Digital Makers

Nesta-digital makersThe idea of encouraging young people to become creators with technology rather than purely consumers has been present in education circles for some time – but in recent years the impetus to see more of this happening in schools has increased, particularly given the high demand for technology-realted skills, including coding, in the current and future workforce. 

Young Digital Makers is a report just out from Nesta in the UK that highlights the opportunities and identifies gaps and next steps for young people to create with technology across the UK.

The report explores the emerging field of digital making for young people in the UK. It charts the organisations providing opportunities for young people to make things with technology; looks at how these opportunities relate to what young people learn in school; and explores the attitudes of young people, parents and teachers towards digital making.

The rationale for the focus on digital makers is described in the report as..

For most young people digital technology is an everyday part of life. Many are avid consumers of digital media. However they often don’t understand how to manipulate the underlying technology, let alone how to create it for themselves.

As technology shapes our world, young people need to be able to shape it too. As skills and work become increasingly technologically mediated, the need for digital skills is paramount with some calculating a potential £2 billion loss to the UK economy from unfilled roles requiring such skills.

In New Zealand we have yet to see this emphasis emerge as a serious focus in our education system, yet the need is the same. We do have the emergence of the Maker Movement present in initiatives such as Maker Crate, Fab Lab and Mind Lab – and there is evidence of programmes developing in some schools, usually led by the enthusiasm of a particular teacher. We have yet, however to design and implement a national level initiative that  makes this sort of experience a part of what every student has while at school. 

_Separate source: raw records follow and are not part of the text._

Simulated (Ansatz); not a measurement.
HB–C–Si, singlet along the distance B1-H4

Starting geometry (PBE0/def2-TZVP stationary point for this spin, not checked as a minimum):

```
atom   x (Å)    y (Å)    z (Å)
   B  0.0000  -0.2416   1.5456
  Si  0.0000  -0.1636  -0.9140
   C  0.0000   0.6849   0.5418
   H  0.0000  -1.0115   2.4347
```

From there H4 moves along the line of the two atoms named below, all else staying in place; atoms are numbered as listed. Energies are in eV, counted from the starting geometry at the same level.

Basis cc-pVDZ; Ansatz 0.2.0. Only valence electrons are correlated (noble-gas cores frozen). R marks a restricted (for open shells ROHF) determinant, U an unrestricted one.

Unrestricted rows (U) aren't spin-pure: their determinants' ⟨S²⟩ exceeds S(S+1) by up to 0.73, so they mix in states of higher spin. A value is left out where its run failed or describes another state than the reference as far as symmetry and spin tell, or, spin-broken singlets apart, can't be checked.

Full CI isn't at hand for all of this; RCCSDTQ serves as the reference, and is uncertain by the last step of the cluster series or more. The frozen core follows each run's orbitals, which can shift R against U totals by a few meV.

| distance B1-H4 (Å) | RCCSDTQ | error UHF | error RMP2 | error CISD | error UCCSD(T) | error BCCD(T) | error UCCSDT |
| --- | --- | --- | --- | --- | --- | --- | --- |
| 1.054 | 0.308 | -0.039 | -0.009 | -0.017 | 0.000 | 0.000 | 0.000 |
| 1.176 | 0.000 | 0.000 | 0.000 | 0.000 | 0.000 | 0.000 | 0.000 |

Coding is a key part of this thinking, and in the UK this also is receiving large scale government and business support. There, Samsung, Microsoft, ARM and the people behind Raspberry Pi are collaborating with publicly funded UK broadcaster the BBC on the Micro Dot device in an effort to provide 1 million UK children a free computer for coding.

Such initiatives prompt me to consider how seriously we are thinking about the future of our young learners in NZ schools, and how well we are preparing them with skills, competencies and knowledge required to participate effectively in the knowledge age. We are a small, island nation of just 4.5 million people, over 10,000km from our key markets, contributing globally in a world that is increasingly digital and where the traditional approach to exchanging goods and services will be challenged considerably in the lifetime of the current generation of school students. With or without any form of national initiative, schools need to be promoting maker opportunities for their students, combining with local businesses and the community to ensure they can provide authentic, rich experiences that develop the foundational knowledge and skills required. 

One thought on “Digital Makers

  1. I agree New Zealand needs to make a real effort to ensure we have a focus on 'making' and 'creativity' across our schools. Somehow, we are still in a situation where ECE and Junior Schools have this focus but then it is lost as our learners move through the system. The power of combining the digital and non-digital world to enhance making opens up a whole realm of possibilities never seen before. The Makerspace Playbook has many good tips for how schools can get started and includes a pedagogy section as well as the more practical.